How does GitHub Actions handle pull requests?

Pull requests from forks are a special case for GitHub Actions.

It’s often useful to trigger automation in response to a pull request. For example, a maintainer might want to automatically run a project’s tests so that a contributor can see whether their change breaks anything. A maintainer might also want to automatically add comments and labels to a new pull request.

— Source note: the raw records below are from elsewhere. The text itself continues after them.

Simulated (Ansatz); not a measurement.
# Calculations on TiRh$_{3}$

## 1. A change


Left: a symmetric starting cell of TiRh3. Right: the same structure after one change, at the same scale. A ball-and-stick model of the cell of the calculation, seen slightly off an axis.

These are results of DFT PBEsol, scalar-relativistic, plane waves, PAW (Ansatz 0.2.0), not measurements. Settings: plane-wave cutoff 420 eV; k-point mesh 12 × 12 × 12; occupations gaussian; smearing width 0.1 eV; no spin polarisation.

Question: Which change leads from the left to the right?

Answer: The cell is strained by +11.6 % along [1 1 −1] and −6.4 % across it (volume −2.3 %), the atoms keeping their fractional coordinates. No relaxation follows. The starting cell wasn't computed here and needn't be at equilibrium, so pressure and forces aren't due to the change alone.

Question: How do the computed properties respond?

However, it’s important that the author of a pull request can’t access the repository’s secrets (e.g. by updating a workflow file to print out the secrets instead of running tests). To address this issue, GitHub provides two different ways to trigger Actions workflows from pull requests:

  • The pull_request event simulates a merge of the pull request, and triggers Actions workflows based on the configuration and code at the merge commit. This is intended for e.g. running tests, and verifying that the code would still work if the pull request was merged. However, since the code in the pull request is potentially malicious, workflows triggered by the pull_request event are run without access to the repository’s secrets.
  • The pull_request_target event triggers Actions workflows based on the configuration and code at the base branch of the pull request. Since the base branch is part of the base repository itself and not part of a fork, workflows triggered by pull_request_target are trusted and run with access to secrets. This is intended for e.g. adding comments and labels to new pull requests (which requires a GitHub API token).

Nonsensical pull requests vs. GitHub Actions

So in case you didn’t spot it, the nonsensical pull requests that we created earlier weren’t entirely useless – they also had a side-effect of breaking the GitHub Actions permission model.

To see why, look at the last part of the previous section:

Since the base branch is part of the base repository itself and not part of a fork, workflows triggered by pull_request_target are trusted and run with access to secrets.

Only people with write access to the base repository can push to branches in it. So this seems fine, provided that the “base branch” of a pull request is actually a branch.

But we just created a pull request where the “base branch” is a commit hash, not a branch. And anyone can create a new commit hash in the base repository, since GitHub shares commits between forks.

As a result, an attacker could:

  1. Fork any public repository that uses GitHub Actions4
  2. Create a pull request to the repository (updating the readme, say)
  3. Create a malicious Actions workflow with the pull_request_target event (example), and separately commit it to the fork
  4. Update the base branch of the pull request from step (2) to the commit hash from step (3)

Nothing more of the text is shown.